Google has said before they didn't use Clang and LLVM because of performance issues. GCC is far from dead, and probably never will. Clang generated code is still typically 10-20% slower than GCC. Lots of companies work on GCC, including Google, Intel, AMD, IBM, Red Hat and others.


I've seen this "10-20% slower" meme several times, but I've also read several accounts of 10-20% faster runtime performance.

All I know for sure is I compiled my codebase with Clang for the first time yesterday and the compilation time was absurdly short. I thought the compiler was broken. And it enables excellent tools like clang_complete for Vim code completion.


It depends on the code - while GCC, being more mature, is typically better at most optimisations, there are a few cases where Clang produces code that is a fair bit faster.

Over time, as Clang gets more mature, it will become more and more on par (or better) than GCC.


Woah, let's not conflate compilation-speed with runtime-speed...


Read carefully and you'll see I was not.


May be but your post was ambiguous wrt its implications. Defensive writing would have had you writing it more carefully about what you meant.

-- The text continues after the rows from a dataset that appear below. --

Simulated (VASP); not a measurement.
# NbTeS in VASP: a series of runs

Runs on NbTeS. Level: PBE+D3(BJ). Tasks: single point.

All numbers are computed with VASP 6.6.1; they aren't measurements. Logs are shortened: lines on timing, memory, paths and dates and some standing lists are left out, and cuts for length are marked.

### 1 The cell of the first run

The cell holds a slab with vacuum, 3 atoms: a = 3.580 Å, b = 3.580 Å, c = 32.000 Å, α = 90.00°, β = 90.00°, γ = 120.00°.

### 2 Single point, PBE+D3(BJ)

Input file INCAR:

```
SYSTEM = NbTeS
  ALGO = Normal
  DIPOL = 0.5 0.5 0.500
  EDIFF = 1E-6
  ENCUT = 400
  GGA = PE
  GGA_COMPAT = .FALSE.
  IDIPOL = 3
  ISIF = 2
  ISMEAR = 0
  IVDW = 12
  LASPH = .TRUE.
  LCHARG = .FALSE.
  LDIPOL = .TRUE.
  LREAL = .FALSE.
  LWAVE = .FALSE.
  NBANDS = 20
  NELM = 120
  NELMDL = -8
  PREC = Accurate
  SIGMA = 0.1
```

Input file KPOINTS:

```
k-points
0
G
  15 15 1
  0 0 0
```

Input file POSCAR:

The parent was not intimating what you inferred.


Apple's been pushing developers toward LLVM for several years, and is bound to make it an app store requirement at some point.

I've observed no such 10-20% slowdown on iOS, which is more CPU-constrained than most realms. Typically, LLVM-generated code is equivalent to or faster than gcc. Sometimes it's much faster.


Just a guess: couldn't be an x86(-64) vs ARM thing? Like GCC being better on x86, and LLVM on par with it on ARM? Or maybe they tuned the compiler for the iDevices?


People forget that AOT can only get you so far. JIT not only has all the info the AOT mechanism has, but also has real runtime fact based data, and can do wonders with it.


LLVM isn't really a JIT, and I've never heard of people using it as one for C++. (Also, those that tried to use it as a JIT had lots of problems, like Unladen Swallow).


Rubinius is using it successfully though (I think anyways, does the Ruby community have benchmarking infrastructure?)


Yes. My impression is that it's the same kinda-sorta successfully as Unladen Swallow - pretty good, but nothing like LuaJIT2, V8 or SpiderMonkey.


Apparently PyPy still has work to do, we must insert ourselves into this list!


For the sake of argument:

What is an example of an optimization that a JIT compiler can make that a AOT compiler cannot?

If the developer is able to profile the application on typical end-user workloads, don't profile-guided optimizations provide the same benefit as JIT runtime profiling?

Why can't an AOT compiler just consider every path a "hot" path?

Last but not least: Got any benchmarks?


For one: JIT can do polymorphic inline caching (you can read more about from Google's senior vice president of operations Urs Hölzle[1]), while AOT can't.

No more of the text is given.